POSTED September 18, 2009 11:06 p.m.
The Turlock Unified School District already adjusted their budget for the poor economy three years ago, but now new State legislation is reducing school district funding even further.
TUSD updated their budget Tuesday to account for new cuts from the State. The State reduced district funding by $8.2 million for the 2009/2010 school year, according to Lori Decker, TUSD chief financial officer.
Even with the cuts, the TUSD budget will break even because of cuts the District started making years ago in preparation for the falling economy, Decker said.
The $8.2 million in cuts from the State will not create a deficit in the TUSD budget thanks to $3.6 million in stimulus funds, $2.1 million saved from categorical program sweeps and the $6 million in TUSD cuts that started in 2008/2009, she said.
“When making cuts we think about if it is essential to the children to provide them with the best education,” she said. “If it is essential we save it and if not, we cut it to be conservative with our money.”
The categorical program sweeps are extra money that is not being used in certain programs that will help save money, Decker said. Some losses are buy back days, additional counselors, and maintenance funds. No programs are being eliminated. Only extra money is being taken to help balance out the cuts from the State.
The cuts TUSD is making will not affect the necessities for children to get a good education, she said.
“Most budgets are 80 to 85 percent personnel,” Decker said. “So it is not easy making cuts because we don’t want to cut salaries, benefits or employees.”
Three years ago, TUSD started to expect cuts with the downfall of the economy, she said. Cuts were made in the 2008/2009 school year of about $5 million and cuts for the 2009/2010 school year total $6.4 million.
Some of the cuts last year were a three percent pay decrease for all employees, the elimination of transportation for GATE and Magnet students, and the transition to a traditional calendar for all schools to decrease the amount of days schools would be in use, Decker said. Those cuts are still in place for the 2009/2010 school year and no additional cuts are planned to be made, unless the state makes additional cuts.
The state adopted a budget in February for the 2008/2009 and 2009/2010 school year, she said. Almost a week later, the state realized their budget was out of balance, Decker said. The state was supposed to make cuts in 2008/2009 but failed to do so, and those cuts are being made now in the 2009/2010 school year. The current budget was passed June 30, 2009.
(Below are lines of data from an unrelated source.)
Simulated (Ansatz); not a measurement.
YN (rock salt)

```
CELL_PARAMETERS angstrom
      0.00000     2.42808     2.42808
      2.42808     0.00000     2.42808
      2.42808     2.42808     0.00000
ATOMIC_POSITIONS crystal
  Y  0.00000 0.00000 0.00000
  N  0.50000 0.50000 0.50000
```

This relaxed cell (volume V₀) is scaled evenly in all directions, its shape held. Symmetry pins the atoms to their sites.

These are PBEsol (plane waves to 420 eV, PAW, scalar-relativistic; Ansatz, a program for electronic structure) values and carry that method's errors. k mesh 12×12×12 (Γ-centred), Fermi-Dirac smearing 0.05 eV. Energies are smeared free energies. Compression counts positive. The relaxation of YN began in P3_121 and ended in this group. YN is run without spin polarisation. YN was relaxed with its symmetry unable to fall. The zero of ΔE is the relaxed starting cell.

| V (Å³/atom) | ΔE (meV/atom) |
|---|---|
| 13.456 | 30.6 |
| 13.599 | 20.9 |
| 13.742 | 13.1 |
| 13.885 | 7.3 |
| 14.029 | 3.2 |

After the 2008/2009 school year, TUSD was expecting their reserves to be at 10.9 percent of annual expenditures, but at the end of the year their reserves had increased by $4.4 million to 14.7 percent, Decker said. By state law school districts must have a reserve of at least three percent, but on average school districts have about 10 to 12 percent in reserves.
TUSD is hoping to not touch their 14.7 percent in reserves, just in case there are more education cuts, she said. Even after cuts for the 2009/2010 school year, the 14.7 percent in reserves will remain untouched.